You’ve got a basic flaw in your logic. This statement will never be true
$date = date("Y-m-d h:i:s");
$sql = "UPDATE `sys_attendance` SET `clock_out` = ? WHERE `emp_id` ='$emp_id' AND `c_date` ='$date'";
$date is a full date time including time, so it shouldn’t find a match. Is c_date hold just a date or is it a timestamp?
If it’s a date, then @m_hutley’s approach is still best, but you can change your query to something similar. Just make it completely parameterized, not haphazard like it is now…
elseif (isset($_POST['Check-out'])) {
$time = date("Y-m-d h:i:s");
$date = date("Y-m-d "); // note the different format here....
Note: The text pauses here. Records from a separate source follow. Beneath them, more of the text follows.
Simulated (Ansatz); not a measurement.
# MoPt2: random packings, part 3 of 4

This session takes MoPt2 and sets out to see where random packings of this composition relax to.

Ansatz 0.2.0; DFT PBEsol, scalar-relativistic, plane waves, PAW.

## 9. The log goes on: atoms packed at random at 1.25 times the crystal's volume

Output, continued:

$emp_id = $_SESSION['user-id'];
$sql = "UPDATE `sys_attendance` SET `clock_out` = ? WHERE `emp_id` = ? AND `c_date` = ?"; // note the change here....
$stmt = mysqli_stmt_init($conn);
if (!mysqli_stmt_prepare($stmt,$sql))
{
header("Location: ../admin/home.php?error=sqlerror", true);
exit();
}
else{
mysqli_stmt_bind_param($stmt,"s",$time);
mysqli_stmt_bind_param($stmt,"s",$emp_id); // added to match changed query above
mysqli_stmt_bind_param($stmt,"s",$date); // added to match changed query above
mysqli_stmt_execute($stmt);
mysqli_stmt_store_result($stmt);
$_SESSION['msg-type'] = 'success';
$_SESSION['msg-descrp'] = "You\'re Successfully Checked Out";
header("Location: ../admin/home.php?result=You-Are-Checked-Out_Now&time=".$time."&date=".$date."&emp_id=".$emp_id, true);
exit();
}
}
If c_date is a timestamp, it’s going to be more difficult because you’re going to have to convert the timestamp in the database to a date. The other issue here is you’re only allowing one check-in and out per day. That’s going to hamper you later.
That is a good way to kill database performance on larger tables.
In these cases BETWEEN is a better choices, WHERE c_date BETWEEN ‘2019-11-01 00:00:00’ AND ‘2019-11-01 23:59:59’
Edit:
If the column type in MySQL is TIMESTAMP, it is not a unix timestamp. It is a normal DATETIME structure, only set to UTC timezone, and it can use the database date functionality.